I am well aware, as you, Mr Speaker, and the whole House will be, of my hon. Friend’s commitment in that regard. Indeed, on 29 September, under his leadership, Reading West schools and others will be holding a futures fair. It is critical that that becomes the norm, not the exception, with businesses, schools, careers guidance bodies and Government working together to turn people’s ambitions into reality.
(13 years, 9 months ago)
Commons Chamber1. How many apprenticeship starts there have been in the academic year 2010-11 to date.
6. How many apprenticeship starts there have been in the academic year 2010-11 to date.
All our Christmases have come together.
Provisional data show that there were 119,800 apprenticeship starts in the first quarter of the 2010-11 academic year. That good news confirms that employers are recognising the value of apprenticeships to building growth and competitiveness. The Government are committed to increasing the budget for apprenticeships to over £1.4 billion in the 2011-12 financial year.
As part of the recent apprenticeships week, the National Apprenticeship Service launched a 100-day campaign in Reading. By the end of the first day alone, 28 pledges of places and a further 19 expressions of interest had been received from local employers. Will the Minister join me in congratulating Reading’s employers, Reading borough council, the Reading Post and other local organisations on supporting that excellent initiative and demonstrating what can be achieved when business and Government work together?
(13 years, 9 months ago)
Commons ChamberMy hon. Friend is absolutely right, and his experience will be typical of many hon. Members’ experience, because this will have been a wasted year.

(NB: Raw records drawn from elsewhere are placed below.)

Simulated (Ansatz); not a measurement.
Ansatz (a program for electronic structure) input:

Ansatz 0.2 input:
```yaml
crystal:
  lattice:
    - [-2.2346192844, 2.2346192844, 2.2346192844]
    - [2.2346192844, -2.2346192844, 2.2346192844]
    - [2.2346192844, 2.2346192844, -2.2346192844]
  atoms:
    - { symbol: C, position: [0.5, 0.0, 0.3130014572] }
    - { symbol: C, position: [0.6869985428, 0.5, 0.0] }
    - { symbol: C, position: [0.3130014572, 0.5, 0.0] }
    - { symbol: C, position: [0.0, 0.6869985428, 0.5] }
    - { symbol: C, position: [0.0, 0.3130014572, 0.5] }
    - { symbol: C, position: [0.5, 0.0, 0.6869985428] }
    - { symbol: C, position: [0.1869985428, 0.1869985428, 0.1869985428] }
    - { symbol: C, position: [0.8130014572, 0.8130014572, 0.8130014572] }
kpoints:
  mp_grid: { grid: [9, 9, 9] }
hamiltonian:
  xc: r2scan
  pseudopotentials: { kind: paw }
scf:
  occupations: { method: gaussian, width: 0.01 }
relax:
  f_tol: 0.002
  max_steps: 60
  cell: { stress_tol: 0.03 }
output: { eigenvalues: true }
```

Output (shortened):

When the global banking crisis hit, the Labour Government did not sit by hoping that something would turn up. In the six months after that crisis hit, we cut VAT to boost growth; gave businesses time to pay the Revenue; speeded up payments to small businesses; introduced the scrappage scheme; started the enterprise finance guarantee; invested in key technologies and regionally important sectors; boosted investment in education and health; and reformed training support and expanded apprenticeships. In six months there was real energy and drive; from this Government and this Department there has been nothing in nearly nine months. Worse than that, the Business Secretary has made the wrong choices. Each has made life harder for businesses that wanted to invest to create jobs and grow. Instead of creating certainty and confidence, the Business Secretary has sown doubt and confusion.
The right hon. Gentleman talks about a wasted year. Does he not acknowledge that he was part of a Government who wasted 13 years, increasing taxes on businesses, national insurance, regulation and the complexity of the tax system, and doing everything to stifle jobs and growth? Does he not agree that he should be congratulating this Government on reversing many of those excesses and thanking us for putting in place a policy that will lead to growth and jobs?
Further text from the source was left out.